‘Stupid’ Question 23: What is a thread? And what is multithreading?
[To celebrate my first year of programming I will ask a ‘stupid’ questions daily on my blog for a year, to make sure I learn at least 365 new things during my second year as a developer]
What is a thread? And what is multithreading?
A simple question today, to make up for the heavier one yesterday :)
What is a thread?
A lightweight process that performs a sequence of steps (each step executes a line of code). Due to the step by step nature the process time will be the time it takes to take those steps.
What is multithreading?
When you execute multiple threads at the same time
Leave a comment (via email)
I think this simple definition belies the massive complexity multithreading and asynchrony can add to almost any programming solution beyond the obvious basics. E.g.: "Love is a feeling of emotional attraction between two humans" - seems simple enough, right? The problem comes when trying to implement multithreading (and love!) in real scenarios, and I think that warrants it's own discussion... or maybe it's own question? I'd love to see an extended discussion on this.
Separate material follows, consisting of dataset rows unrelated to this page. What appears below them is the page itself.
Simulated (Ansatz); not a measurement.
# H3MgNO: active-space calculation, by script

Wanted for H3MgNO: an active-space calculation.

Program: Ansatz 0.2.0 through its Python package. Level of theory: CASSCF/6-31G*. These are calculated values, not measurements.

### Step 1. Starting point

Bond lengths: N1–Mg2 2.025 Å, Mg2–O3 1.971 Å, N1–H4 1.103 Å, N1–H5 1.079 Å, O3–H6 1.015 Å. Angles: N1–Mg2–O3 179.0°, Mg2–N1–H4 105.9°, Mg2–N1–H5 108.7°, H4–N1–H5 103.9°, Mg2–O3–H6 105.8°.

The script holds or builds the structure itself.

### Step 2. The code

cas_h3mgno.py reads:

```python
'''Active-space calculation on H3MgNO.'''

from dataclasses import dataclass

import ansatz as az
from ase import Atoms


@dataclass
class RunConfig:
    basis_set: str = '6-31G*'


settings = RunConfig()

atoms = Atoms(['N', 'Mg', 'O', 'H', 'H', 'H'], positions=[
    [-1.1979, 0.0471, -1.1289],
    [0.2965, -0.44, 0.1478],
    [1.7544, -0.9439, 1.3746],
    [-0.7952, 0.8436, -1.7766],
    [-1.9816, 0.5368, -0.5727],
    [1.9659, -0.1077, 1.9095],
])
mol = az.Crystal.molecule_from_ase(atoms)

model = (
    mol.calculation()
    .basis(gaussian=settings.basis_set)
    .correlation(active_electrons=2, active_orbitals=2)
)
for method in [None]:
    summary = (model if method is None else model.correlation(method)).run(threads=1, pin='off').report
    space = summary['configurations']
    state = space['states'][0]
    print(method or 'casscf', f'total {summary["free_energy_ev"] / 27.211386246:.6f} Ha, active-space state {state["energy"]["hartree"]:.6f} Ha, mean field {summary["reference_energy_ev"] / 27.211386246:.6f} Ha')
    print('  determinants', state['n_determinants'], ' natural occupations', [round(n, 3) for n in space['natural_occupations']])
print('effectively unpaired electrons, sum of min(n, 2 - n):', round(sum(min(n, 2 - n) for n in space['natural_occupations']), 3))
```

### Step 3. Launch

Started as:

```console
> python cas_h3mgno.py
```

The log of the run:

Belies: "To give a false representation to; misrepresent" I know threading is complex, and that is why I wanted to give a simple get-started-definition,- hoping devs will join in on a discussion. You might have noticed, and joined in yourself in the discussions on the previous questions and therefore hopefully see that I don't try to oversimplify or imply that I am an expert. What i am thinking is that I am allowed to ask, and try to answer, even if I am not an expert or can provide a big discussion on the subject. Or is it so, that only the elite is allowed? I disagree with your statement that I give a false representation, or a missleading one. And please notice that the question does not include the problems that can come with multithreading such as race conditions and deadlocking etc. Threading is a scary subject for many devs, and by giving information a spoonfull at the time I am hoping to feed complex information to others and myself in a pace that one never gets 'full'. I would also love an extended discussion, and many can be found on for example MSDN and Stackoverflow. And I have read them, and I am reading them. This is just my way of serving information, and I know that some will not like it- but it is more important for me those that do. It is often newbies/ n00bs or whatever we would like to call them. devs like me trying to fit in.
Great primer for understanding threading is the article Process and thread fundamentals. I've included an excerpt of the full article below. Single threaded If you've ever lived on your own, then you know what this is like — you know that you can do anything you want in the house at any time, because there's nobody else in the house. If you want to turn on the stereo, use the washroom, have dinner — whatever — you just go ahead and do it. Multi threaded Things change dramatically when you add another person into the house. Let's say you get married, so now you have a spouse living there too. You can't just march into the washroom at any given point; you need to check first to make sure your spouse isn't in there! If you have two responsible adults living in a house, generally you can be reasonably lax about “security” — you know that the other adult will respect your space, won't try to set the kitchen on fire (deliberately!), and so on. Now, throw a few kids into the mix and suddenly things get a lot more interesting.
You are, of course, correct! And I apologize if my post sounded negative our elitist in any way. I'm positive you aren't trying to misrepresent anything to anyone. I'm also not trying to discredit you or this (great) Q&A series in any way. :) Multithreading is one of the things that I feel least comfortable doing. For that very reason I simply wanted to ignite a discussion on the issues with it. Perhaps my wording was too callous though - I'm sorry if that's the case.
Anders: I just don't want to scare the living daylight out of new programmers. Some things become second nature as we get better, and we forget how scary it was/is. Threading is something many devs avoid, which is a shame because it is an important and very interesting subject both for desktop and web development. Fear is not a good learning tool, it makes you supress information given at that time. But good feelings, like 'hey- this ain't to bad. I understand this, this is easy!' will stick. And little by little we will add complexity without the student even noticing. People ask me how I can run a marathon. I say one step at the time. That one step is so easy. And so is the next one. after 42 Km it was an easy run. Whenever it got hard, i just had to take one more step. So the questions are just that, steps. One question at the time, one step at the time, we all become marathon developers. I am not at least comfortable with threading, I can make things happen, but I am never 100% what is really happening in the background. But understanding the very basic, what it is, I reckon that will on it's own spark new questions and a dev can see what potential problems might be. And I think that even if the answers are very short, they do answer the what question. Now, why and how - that is a big and hard discussion,- one that i am not comfortable to lead at this moment.
I believe the name "thread" comes from a shortening of "thread of execution", which itself is a personification from "Thread of Life"
Locks aren't already necessary aren't the only answer. There's a great post about lock-free algorithms. There's also things like 0mq for communicating between threads.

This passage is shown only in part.